As 1986’s largest gas field discovery in Alberta in the preceding decades nears depletion, the Caroline-area complex built to process its sour gas will be shifting gears.
Shell’s production superintendent for Central Alberta said the company’s Caroline field is nearing 95 per cent recovery.
The company is growing its Rocky Mountain House play, which will instead provide sweet gas to the Caroline Complex, said Mark Weiss.
“While this will change the dynamics of the plant significantly, it will allow us to remain a fixture in the community for decades to come,” he said.
A team of Shell’s geologists and geophysicists discovered the sour natural gas field in 1986. At the time, it was Alberta’s largest natural gas discovery in 20 years.
Its raw natural gas and gas liquids reserves were estimated at 56 billion cubic metres (2.1 trillion cubic feet).
The Shell Caroline Complex began operating in 1993 to separate and process the sour natural gas.

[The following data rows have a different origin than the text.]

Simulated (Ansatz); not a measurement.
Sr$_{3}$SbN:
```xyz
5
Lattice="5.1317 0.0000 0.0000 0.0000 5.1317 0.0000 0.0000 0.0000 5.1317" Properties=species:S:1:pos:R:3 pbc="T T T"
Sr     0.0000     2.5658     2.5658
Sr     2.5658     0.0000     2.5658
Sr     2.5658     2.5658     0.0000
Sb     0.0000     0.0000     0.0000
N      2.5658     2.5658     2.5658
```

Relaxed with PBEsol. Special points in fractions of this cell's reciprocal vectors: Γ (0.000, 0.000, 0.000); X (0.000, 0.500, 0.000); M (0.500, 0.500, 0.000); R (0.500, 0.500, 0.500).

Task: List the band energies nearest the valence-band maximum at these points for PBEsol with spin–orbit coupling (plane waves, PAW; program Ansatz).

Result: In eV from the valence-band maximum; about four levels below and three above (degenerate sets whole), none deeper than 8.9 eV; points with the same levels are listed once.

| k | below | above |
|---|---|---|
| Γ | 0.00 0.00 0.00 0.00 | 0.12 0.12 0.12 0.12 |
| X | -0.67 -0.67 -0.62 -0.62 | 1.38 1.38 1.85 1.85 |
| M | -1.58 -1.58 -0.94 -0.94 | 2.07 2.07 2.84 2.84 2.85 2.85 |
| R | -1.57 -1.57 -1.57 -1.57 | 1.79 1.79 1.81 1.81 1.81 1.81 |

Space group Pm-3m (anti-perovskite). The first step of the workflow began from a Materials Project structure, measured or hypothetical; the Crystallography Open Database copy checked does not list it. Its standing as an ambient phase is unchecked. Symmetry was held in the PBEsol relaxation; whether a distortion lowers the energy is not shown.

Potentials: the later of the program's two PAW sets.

Constructed over a period of 30 months at a cost of about $1 billion, today it is the newest, most technologically advanced of Shell’s three sour gas processing facilities in Western Canada.
Shell is the major owner and operator of the Caroline Complex which includes the gas field, 10 operating wells, two operating compressor stations, a major gas processing plant and a sulphur forming and storage facility.
The Caroline Complex produces sales gas (methane), natural gas liquids, condensate and sulphur.
Weiss said “it is a truly unique and special opportunity” to be celebrating the plant’s 25th anniversary in the community where he was raised.
“This will be a recognition of not only producing gas, but a celebration of true community involvement and collaboration over the past quarter century. Like the community in which it resides, the people are the strength and backbone of the Caroline organization and they are the reason why we have achieved this milestone,” he added.
Alice Murray, a recently retired Shell employee said she was very proud to be part of those 25 years “and witness the sincerity and integrity Shell exhibited in becoming a part of the community.”
The former community liaison of the Shell Caroline Complex was one of the founders of the Sundre Petroleum Operators Group (SPOG).
In 1992, SPOG was exclusively made up of industry members who were working together to provide efficiencies in emergency response plans within the Sundre area.
That year, a sweet gas transmission line explosion in the Caroline area caused concern amongst area residents and landowners. Communication between industry and stakeholders in the area was said to be extremely lacking.
Murray is said to have spearheaded the efforts to change the way that industry engaged with communities based on collaboration and inclusion. It fostered the approach of including the industry operators to become members of communities.
Twenty-five years after Caroline Complex became operational, Murray commended Shell.
“The local jobs, the contributions to so many needs within our communities and the attitude of truly wanting to be a good neighbour has made you a very valued part of our community. Wishing you 25 more years of safe operations.”
Currently, the Caroline Complex produces sales gas (methane), natural gas liquids, condensate and sulphur.
Methane is shipped by pipeline to markets in Eastern Canada and the United States. It is used primarily for heating and electrical generation.
Natural gas liquids (NGL) include propane, butane and ethane.
Propane is sold to domestic and U.S. distributors for heating, crop drying, auto fuel and petrochemical feedstock.
Butane is shipped to refineries where it is used as a gasoline blending component and to petrochemical plants for use as a feedstock.
Ethane is shipped by pipeline to petrochemical plants where it is used as a "building block" for a variety of chemicals and plastics.
Condensate is a petroleum liquid similar to unrefined gasoline. It is shipped by pipeline to refineries as a feedstock to convert crude oil into various finished petroleum products, or for use as a diluent that thins the heavy crude oil so that it will pump or move through a pipeline.
Sulphur is pipelined 41 kilometres to the Shantz Sulphur Forming facility where it is formed into pellets and transported by rail to Vancouver for shipment to international markets.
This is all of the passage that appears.